Additionally, Rule 9(b) of the Federal Rules of Civil Procedure states that “a party must state with particularity the circumstances constituting fraud.” Fed.R.Civ.P. 9(b). Generally speaking, a plaintiff seeking to comply with Rule 9(b) must “allege the time, place, and content of the alleged misrepresentation on which he or she relied; the fraudulent scheme; the fraudulent intent of the defendants; and the injury resulting from the fraud.” U.S. ex rel. Bledsoe v. Cmty. Health Sys., Inc., 501 F.3d 493, 504 (6th Cir. 2007) (quoting U.S. ex rel. Bledsoe v. Cmty. Health Sys., Inc., 342 F.3d 634, 643 (6th Cir. 2003)). “Where a complaint alleges ‘a complex and far- reaching fraudulent scheme,' then that scheme must be pleaded with particularity and the complaint must also ‘provide examples of specific' fraudulent conduct that are ‘representative samples' of the scheme.” U.S. ex rel. Marlar v. BWXT Y-12, LLC, 525 F.3d 439, 444-45 (6th Cir. 2008) (quoting Bledsoe., 501 F.3d at 510).

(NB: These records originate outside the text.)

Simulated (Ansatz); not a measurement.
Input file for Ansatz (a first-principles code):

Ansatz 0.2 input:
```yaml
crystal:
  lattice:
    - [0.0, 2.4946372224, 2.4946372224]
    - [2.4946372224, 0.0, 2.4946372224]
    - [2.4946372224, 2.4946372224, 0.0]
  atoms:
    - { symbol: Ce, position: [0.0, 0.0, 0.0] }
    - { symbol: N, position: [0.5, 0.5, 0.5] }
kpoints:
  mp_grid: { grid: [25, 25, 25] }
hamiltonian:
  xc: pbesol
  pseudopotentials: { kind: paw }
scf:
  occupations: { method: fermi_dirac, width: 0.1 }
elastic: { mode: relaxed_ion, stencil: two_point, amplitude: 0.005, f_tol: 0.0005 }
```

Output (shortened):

This heightened pleading standard is designed to prevent “fishing expeditions, ” to protect defendants' reputations from allegations of fraud, and to narrow potentially wide-ranging discovery to relevant matters. Chesbrough v. VPA, P.C., 655 F.3d 461, 466 (6th Cir. 2011) (quoting U.S. ex rel. SNAPP, Inc. v. Ford Motor Company, 532 F.3d 496, 503 n.11 (6th Cir. 2008)). However, the Sixth Circuit has explained that Rule 9(b) “should not be read to defeat the general policy of simplicity and flexibility in pleadings contemplated by the Federal Rules.” SNAPP, 532 F.3d at 504. “So long as a [plaintiff] pleads sufficient detail-in terms of time, place, and content, the nature of a defendant's fraudulent scheme, and the injury resulting from the fraud-to allow the defendant to prepare a responsive pleading, the requirements of Rule 9(b) will generally be met.” Id.

III. ANALYSIS

A. Pleading Fraud-Based Claims with Particularity

1. Applicability of Rule 9(b)

Rule 9(b)'s particularity requirement applies not only to claims that explicitly go under the name “fraud” but also to any other “claims sounding in fraud.” Smith v. Bank of Am. Corp., 485 Fed.Appx. 749, 751 (6th Cir. 2012). Based on that principle, district courts in Tennessee have held that Rule 9(b) applies to TCPA claims. See, e.g., Harding v. BMW of N. Am., LLC, No. 3:20-CV-00061, 2020 WL 5039439, at *2 (M.D. Tenn. Aug. 26, 2020) (Trauger, J.); Bridgestone Ams., Inc. v. Int'l Business Machines Corp., 172 F.Supp.3d 1007, 1019 (M.D. Tenn. 2016) (Sharp, J.); Carbon Processing & Reclamation, LLC v. Valero Mktg. & Supply Co., 694 F.Supp.2d 888, 900, 915 (W.D. Tenn. 2010). Accordingly, Rule 9(b) applies to at least two of TennEx's claims: Count One (under the TCPA) and Count Four (for intentional misrepresentation/fraud).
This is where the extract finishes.